As I’ve mentioned a few times now, I’ve just formed a new face-to-face group, and we’re starting with 3 sessions of GURPS Dungeon Fantasy, just to test the group dynamics, scheduling logistics etc.
Yesterday we had our first session.
A few preliminary observations:
- The first session went very well, I think.
I’d be happy to call it a raging success simply on the grounds that the GM (me!) had an excellent time – as we all know, that’s the main thing 🙂 But for the benefit of those perverse people who insist on taking into account the players‘ pleasure, I’ll record here my impression that everyone involved had at least a moderately good time. Am I right about this? I’m not sure – as I said, I don’t know all the players well. It will be interesting to get some feedback from them, which I hope to do over the next few days.
- I’m rusty, rusty, rusty on the combat rules!
The last few campaigns I’ve GM’d have been very narrative-heavy, didn’t involve much combat, and didn’t use minis or maps for the (rare) combat scenes. The last time I played in a long campaign that did use map-based combat extensively, we were using the HERO system rather than GURPS (I talk about that campaign here, if you’re interested).
This means that I’m pretty rusty on some of the finer points of the GURPS tactical combat system. During this first session, my rustiness really made itself evident. I’ll provide a few examples in a future post – I think they may be interesting to some readers (even if only as an opportunity to mock me for my stupid mistakes.) But for now, suffice to say that I’m looking forward to the next session, when I can correct for my earlier mistakes and start running that aspect of the game more fluently.

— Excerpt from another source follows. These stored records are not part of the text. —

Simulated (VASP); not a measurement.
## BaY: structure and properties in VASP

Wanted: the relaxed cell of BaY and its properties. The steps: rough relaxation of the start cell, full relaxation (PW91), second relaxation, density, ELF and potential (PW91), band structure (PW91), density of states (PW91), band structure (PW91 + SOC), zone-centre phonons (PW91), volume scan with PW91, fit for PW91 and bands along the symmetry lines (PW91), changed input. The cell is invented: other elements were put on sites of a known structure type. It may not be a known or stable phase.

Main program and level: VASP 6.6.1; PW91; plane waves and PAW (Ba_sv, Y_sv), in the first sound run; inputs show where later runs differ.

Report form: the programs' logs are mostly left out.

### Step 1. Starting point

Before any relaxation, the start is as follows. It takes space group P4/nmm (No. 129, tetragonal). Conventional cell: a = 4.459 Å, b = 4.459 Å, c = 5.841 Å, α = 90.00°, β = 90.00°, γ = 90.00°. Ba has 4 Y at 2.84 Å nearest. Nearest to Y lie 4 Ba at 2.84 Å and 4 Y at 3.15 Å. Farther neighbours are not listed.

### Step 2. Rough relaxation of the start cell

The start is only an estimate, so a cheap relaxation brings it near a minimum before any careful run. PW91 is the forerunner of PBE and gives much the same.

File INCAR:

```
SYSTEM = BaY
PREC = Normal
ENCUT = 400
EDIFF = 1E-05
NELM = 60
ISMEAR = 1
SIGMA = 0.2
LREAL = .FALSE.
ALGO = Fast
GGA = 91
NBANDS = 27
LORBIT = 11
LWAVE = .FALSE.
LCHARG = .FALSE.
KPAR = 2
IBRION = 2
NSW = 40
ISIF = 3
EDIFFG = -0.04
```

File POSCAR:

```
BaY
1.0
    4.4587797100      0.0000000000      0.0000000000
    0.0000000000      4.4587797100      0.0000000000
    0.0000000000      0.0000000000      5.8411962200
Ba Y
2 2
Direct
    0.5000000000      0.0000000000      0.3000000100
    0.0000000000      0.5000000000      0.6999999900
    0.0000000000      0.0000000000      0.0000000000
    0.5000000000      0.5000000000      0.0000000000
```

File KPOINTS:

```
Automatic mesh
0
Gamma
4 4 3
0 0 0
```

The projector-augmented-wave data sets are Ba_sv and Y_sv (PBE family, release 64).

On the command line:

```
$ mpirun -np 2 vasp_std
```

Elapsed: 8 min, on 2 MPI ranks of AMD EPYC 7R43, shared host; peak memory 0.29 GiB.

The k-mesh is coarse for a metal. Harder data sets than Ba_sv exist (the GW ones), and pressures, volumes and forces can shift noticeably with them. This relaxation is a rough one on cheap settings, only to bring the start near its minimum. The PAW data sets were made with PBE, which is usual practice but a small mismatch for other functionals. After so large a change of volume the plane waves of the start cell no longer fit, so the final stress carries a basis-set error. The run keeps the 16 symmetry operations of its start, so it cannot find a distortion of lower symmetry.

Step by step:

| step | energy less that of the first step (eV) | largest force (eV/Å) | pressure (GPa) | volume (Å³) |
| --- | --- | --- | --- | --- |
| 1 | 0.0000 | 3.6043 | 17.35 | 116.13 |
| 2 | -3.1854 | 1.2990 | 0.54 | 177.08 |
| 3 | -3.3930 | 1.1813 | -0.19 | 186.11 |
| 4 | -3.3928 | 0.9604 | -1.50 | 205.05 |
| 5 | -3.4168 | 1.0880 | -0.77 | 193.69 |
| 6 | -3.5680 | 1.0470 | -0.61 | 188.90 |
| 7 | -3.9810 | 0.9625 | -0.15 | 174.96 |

- All the old adages are true.
They say “no plan survives contact with the players,” and that has been absolutely true of pretty much every roleplaying session I’ve ever GM’d (since I learned to stop railroading things entirely, that is). It was certainly true yesterday.
I had a clear and carefully constructed plan for how the session would proceed. That plan lasted precisely one scene, and then had to be thrown out the window in favor of improvisation. Luckily my prep work had been of the “prepare yourself to improvise!” rather than “prepare a novelistic plotline!” type, and I think it all went ok in the end. But there were a few moments when I thought “Ah yes, that’s what throwing out the plan feels like.” That can be a bit nerve-wracking for me as a GM, but if I’ve got enough tricks up my sleeve, then the pressure can be very useful, and I enjoy it. I didn’t have much up my sleeve this time – this is just a test game, and we might throw it out after two more sessions, so I really haven’t laid much of a groundwork – but I was having a good time, and so I enjoyed the feeling of throwing out the plan anyway. Good stuff.
So “no plan survives contact with the players” – yup, tick. As a corollary to this, for me the first session was also a reminder of the truth of some other old roleplaying adages, including “If in doubt, roll and shout!” and (especially) “Don’t create plots, create situations.”
Hmmm…. Now that I type that last one, I find I can’t actually remember whether I got it from somewhere else, or if it’s just something I say to myself – so maybe it’s not an old adage after all. But certainly GM advice often includes other things in the same spirit, so what the hey.
This session, my Dungeon Fantasy hex boards (both Indoor and Outdoor) finally got a workout, which was nice. Even better, we were lucky enough to have a player with a vast collection of D&D minis, plus a bunch of Dwarf Forge tabletop scenery – so all our battle scenes were fairly tricked-out. That really made the board-gamy part of the GURPS tactical combat system richer.
- Roleplaying is fun.
We’re a brand-new group; some of us barely know each other; most of us don’t know the rules; one of us is entirely new to tabletop RPGs. Those are not the ideal conditions for playing GURPS. Yet it was still a great time (from my point of view, at least). So to my mind the final score was Roleplaying: 1, Every Other Human Leisure Activity: 0.
No doubt I’ll have more observations in the days to come, but those are my first thoughts, right now. It was a good day’s gaming. Looking forward to more.
P.S. If those are not the ideal conditions for playing GURPS, what ARE the ideal conditions? This is obviously a longer discussion, but if I had to nominate some, I think I would say something like “A group of good friends, of a range of genders, all enthusiastic gamers, all knowing the rules well, playing their well-loved characters in the 50+xth session of a well-loved long-running campaign.” To me that seems like at least one version of roleplaying at its best. (Not that there aren’t other great ways to roleplay, too). I say all this in passing.
6 thoughts on “New Group, New Campaign: Reflections on Session One”
Sounds like a great start to the campaign, hell, who cares whether the players enjoyed it or not… 🙂
Of course, you’re only going to remember that you don’t remember all the fiddly details for combat when you’re knee deep in it! But I think that’s half the fun, finding your way, learning and re-learning rules, sharing that experience with the group – it’s what makes face to face RPG’s such a great social activity. I definitely envy you Joe – enjoy it!